In article <2851@phred.UUCP> brianr@phred.UUCP (Brian Reese) writes:
>In article <206900136@prism> rob@prism.TMC.COM writes:
>>
>>  It's been said before, but it's worth repeating - The 1.8 number from
>>SI is unrealistic (in general, any number from SI comparing different
>>
>>   In general, a V20 should give you about a 5 - 10% speedup, possibly
>                      ^^^^^^
>>as high as 20 - 30% when running floating point code, which tends to be 
>
>Have you ever actually _tried_ it?  I replaced the CPU in my XT with a V20
>and realized very noticable increase in speed, running a variety of apps.
>If the increase was only 5 - 10%, I really doubt that I would notice it.
>I'd say, on the average, I got a 40 - 50% boost.  (Just for GP, it went
>from 1.0 to 1.8, just like the original poster.)

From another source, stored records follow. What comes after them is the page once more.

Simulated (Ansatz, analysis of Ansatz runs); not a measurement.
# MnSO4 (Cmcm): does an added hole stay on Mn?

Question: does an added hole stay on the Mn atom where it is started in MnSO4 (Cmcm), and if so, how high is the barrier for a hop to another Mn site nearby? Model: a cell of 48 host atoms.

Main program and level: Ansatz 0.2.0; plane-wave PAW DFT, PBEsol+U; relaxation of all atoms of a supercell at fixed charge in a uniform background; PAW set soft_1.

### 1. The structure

Actually, from examining NECs timing, it would seem that an increase
of 20-30% could be expected. Multiplies and divides run 4x faster.
All Effective Addresses take 2 clock cycles, instead of 6+ (the V20
has hardware address calculation as opposed to microcode) The V20 also
does multiple shifts at 1 cycle per bit instead of 4 because of
hardware aid to the microcode (ie - not a barrel shifter which would
do all shifts in 1 cycle. A number of instructions are also 1 or 2
cycles quicker. Of course these numbers are affected by the
instruction cache (which I think might be better on the V20 also)
REP instructions are also speeded up, prefix interrupts are handled
correctly (up to 3 prefixes are 'remembered' as opposed to only 1 on
the 8086 - but the V20 adds a REPC [carry] or REPNC so you could have
4 - but - most people dont use the LOCK prefix) 

As I said before the V20 has all 80186 instructions. In addition the
V20 has REPC, REPNC, bit field instructions, BCD arithmetic string
functions, and 8080 emulation (either mode shift or SW interrupt)

Since someone asked for the number for NEC:

   1-800-632-3531 (or 3532 in California)

Ask for the V20 User's Manual

One complaint I have about the manual: the registers are renamed, and
the instructions are renamed (probably a copyright problem)

One question I have: there is also a 2nd Co-Processor Escape op-code,
does anyone know what this does? (could it support a 387 or something
weird - neat like that? (I doubt it but one could hope))

One note I picked up from a friend - if you send your system in for
repairs, make sure that they pull the V20 if they replace your system
board, my friend lost his V20 because of that (so now he has a
handfull to take care of all future problems - also purchased when it
looked like the supply would dry up real fast)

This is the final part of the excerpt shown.